Swarthmore, Haverford Colleges See Decline in Black, Latino Students Following Supreme Court Decision
There are less Black and Latino freshman at many of the nation’s elite institutions, including at Haverford and Swarthmore Colleges, following a U.S. Supreme Court decision last year banning race-conscious considerations for college admissions.
Haverford College’s domestic students of color declined by 1.6 percentage points, writes Susan Snyder for The Philadelphia Inquirer.
At Haverford, 7.2 percent of U.S.-based first-year class students identified as Black, compared to 8.3 percent last fall. Hispanic students declined from 11.5 percent to 10.2 percent, and there was a .8 percentage point drop in Asian students.
Swarthmore College spokesperson Alisa Giardinelli said preliminary numbers show 52 percent of Swarthmore’s first-year class are domestic students of color, compared to 56 percent last year.
Some college officials blamed the court decision for the decline.

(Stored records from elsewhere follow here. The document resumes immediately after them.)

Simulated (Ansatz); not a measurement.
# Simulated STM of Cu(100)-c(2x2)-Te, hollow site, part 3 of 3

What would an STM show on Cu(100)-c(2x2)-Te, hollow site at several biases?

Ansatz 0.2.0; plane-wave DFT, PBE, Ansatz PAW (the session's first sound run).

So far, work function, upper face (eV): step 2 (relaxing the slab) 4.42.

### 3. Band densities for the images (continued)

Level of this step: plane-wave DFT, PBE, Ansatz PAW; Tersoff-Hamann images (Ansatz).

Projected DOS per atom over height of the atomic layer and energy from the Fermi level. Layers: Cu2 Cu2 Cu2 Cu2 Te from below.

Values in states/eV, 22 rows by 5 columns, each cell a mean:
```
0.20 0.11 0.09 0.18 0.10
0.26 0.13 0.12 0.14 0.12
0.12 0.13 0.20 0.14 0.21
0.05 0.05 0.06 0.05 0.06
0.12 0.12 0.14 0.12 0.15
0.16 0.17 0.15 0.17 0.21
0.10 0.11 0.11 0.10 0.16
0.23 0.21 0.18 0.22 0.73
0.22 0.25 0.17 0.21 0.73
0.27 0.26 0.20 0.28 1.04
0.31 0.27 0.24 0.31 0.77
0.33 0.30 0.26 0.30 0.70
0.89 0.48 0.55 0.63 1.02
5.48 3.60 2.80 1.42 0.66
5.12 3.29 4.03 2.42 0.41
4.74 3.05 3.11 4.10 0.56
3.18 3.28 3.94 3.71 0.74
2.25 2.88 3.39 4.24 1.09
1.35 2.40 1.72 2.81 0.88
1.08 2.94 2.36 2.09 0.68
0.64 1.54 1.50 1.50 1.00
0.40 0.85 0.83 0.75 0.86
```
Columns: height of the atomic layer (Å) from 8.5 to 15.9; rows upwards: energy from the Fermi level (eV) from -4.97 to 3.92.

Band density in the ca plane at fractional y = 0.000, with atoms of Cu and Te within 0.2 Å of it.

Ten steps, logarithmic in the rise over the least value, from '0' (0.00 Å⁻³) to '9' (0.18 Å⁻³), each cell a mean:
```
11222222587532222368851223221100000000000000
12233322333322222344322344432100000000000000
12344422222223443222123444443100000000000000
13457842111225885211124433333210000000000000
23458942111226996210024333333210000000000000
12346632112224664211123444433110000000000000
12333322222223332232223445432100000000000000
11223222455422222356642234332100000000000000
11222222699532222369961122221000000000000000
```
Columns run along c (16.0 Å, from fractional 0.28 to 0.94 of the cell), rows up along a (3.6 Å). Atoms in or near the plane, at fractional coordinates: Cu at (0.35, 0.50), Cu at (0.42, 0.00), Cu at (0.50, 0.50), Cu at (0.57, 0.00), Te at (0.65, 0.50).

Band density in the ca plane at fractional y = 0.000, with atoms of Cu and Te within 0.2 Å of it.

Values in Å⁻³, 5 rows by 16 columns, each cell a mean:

Without race or ethnicity information from applicants, many “well-qualified, well-matched applicants from historically underrepresented backgrounds” were left out who would have been admitted in the past and would have excelled, said Stu Schmill, dean of admissions at MIT.
After the court decision, colleges sought ways to broaden their applicant pools, targeting certain ZIP codes for greater diversity and to access students from lower socioeconomic groups.